Growing Through Criticism – Part Two

To grow through criticism there are some things to note…

1> Understand the difference between constructive and destructive criticism.

You need to learn how to interpret criticism. Is it positive criticism to build you up or negative to tear you down? Someone once said that constructive criticism is when I criticize you; destructive criticism is when you criticize me.

To determine the motive behind the confrontation, ask yourself some questions. 

A> In what spirit is it given? Look behind the words and determine the motives. Is the critic projecting a gentle attitude or a judgmental attitude? If your critic’s attitude is kind, you can rest assured that the criticism is meant to be constructive.

B> When is the criticism given? Times of confrontation must be shared privately, not within public view or hearing. If a person criticizes someone publicly, you can be sure his or her intentions are not the best. They are out to destroy and not to build.

C> Why is the criticism given? This question deals with the attitude of the critic. Is it for personal benefit and growth, or is it given from personal hurt? Sometimes the person who has experienced difficulties and problems will deal with others in a negative, critical way. 

2> Don’t take yourself too seriously.

If you can develop the ability to laugh at yourself, you will be much more relaxed when given or giving criticism. Face it, we all do some stupid and silly things. Blessed is he who can enjoy his blunders. We are approved by God; we don’t have to win the approval of others and look good in their eyes. We are not perfect people. Too many of us take ourselves too seriously and God not seriously enough.

3> Look beyond the criticism and see the critic.

When someone comes to me with news about another person, I am more interested in the person who said it than what was said. In fact, that’s one of my first questions: Who said it? Who told you that? When I find out who the perpetrator is, I know whether or not to listen. I will either straighten up and take it seriously or I will think to myself, “There they go again.”

Keep in mind certain considerations regarding your critic: First, is it someone whose character you respect? Adverse criticism from a wise man is more to be desired than the enthusiastic approval of a fool. Second, is this person frequently critical? Is criticism a pattern? If so, don’t place too much value in what they say. Possibly it’s a way to get attention. Criticism from a positive person, on the other hand, probably deserves your attention.

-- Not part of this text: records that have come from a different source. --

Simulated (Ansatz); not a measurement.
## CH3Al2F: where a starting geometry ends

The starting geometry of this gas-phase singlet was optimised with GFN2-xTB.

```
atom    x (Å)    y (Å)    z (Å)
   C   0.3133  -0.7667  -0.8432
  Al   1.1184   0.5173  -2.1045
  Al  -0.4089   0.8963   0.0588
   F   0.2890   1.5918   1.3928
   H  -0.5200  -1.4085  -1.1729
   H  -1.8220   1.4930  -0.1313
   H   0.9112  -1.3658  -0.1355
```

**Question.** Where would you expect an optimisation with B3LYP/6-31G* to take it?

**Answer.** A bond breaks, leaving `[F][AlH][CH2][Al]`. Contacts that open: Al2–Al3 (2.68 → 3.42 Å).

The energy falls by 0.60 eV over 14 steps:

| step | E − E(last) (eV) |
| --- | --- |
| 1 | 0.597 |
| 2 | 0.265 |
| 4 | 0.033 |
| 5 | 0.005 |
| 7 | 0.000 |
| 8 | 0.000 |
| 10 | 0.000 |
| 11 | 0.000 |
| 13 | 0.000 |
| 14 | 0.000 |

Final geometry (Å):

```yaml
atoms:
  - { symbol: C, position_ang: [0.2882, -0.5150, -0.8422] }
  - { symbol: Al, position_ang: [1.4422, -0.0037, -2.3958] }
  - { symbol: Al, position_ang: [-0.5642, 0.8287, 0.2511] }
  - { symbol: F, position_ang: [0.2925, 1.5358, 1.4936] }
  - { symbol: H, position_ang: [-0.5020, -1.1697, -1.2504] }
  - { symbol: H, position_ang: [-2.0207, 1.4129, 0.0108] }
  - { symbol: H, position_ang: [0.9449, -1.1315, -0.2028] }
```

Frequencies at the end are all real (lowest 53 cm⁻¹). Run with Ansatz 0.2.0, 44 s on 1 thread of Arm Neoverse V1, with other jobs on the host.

Finally, ask yourself this question: Does the critic sincerely want to help me? Remember that people who are busy rowing seldom have time to rock the boat.

4> Watch your own attitude towards the critic.

A negative attitude toward criticism can be more destructive than the criticism itself. Remember, a chip on the shoulder indicates wood higher up! Someone once said, “When you are being run out of town, get to the head of the line and look as though you are leading the parade.” In other words, maintain a positive attitude towards the critic. 

1 Peter 2:21-23 provides the right attitude toward criticism:

“This suffering is all part of the work God has given you. Christ, who suffered for you, is your example. Follow in his steps: He never sinned, never told a lie, never answered back when insulted; when he suffered he did not threaten to get even; he left his case in the hands of God who always judges fairly.”

Could it be that a poor attitude reveals the fact that we have trusted in ourselves, rather than in God who knows the entire situation? If we are trusting Him and are obedient, we can expect some criticism. He often calls us to take an unpopular stand. He has also called us to love those who are critical of us.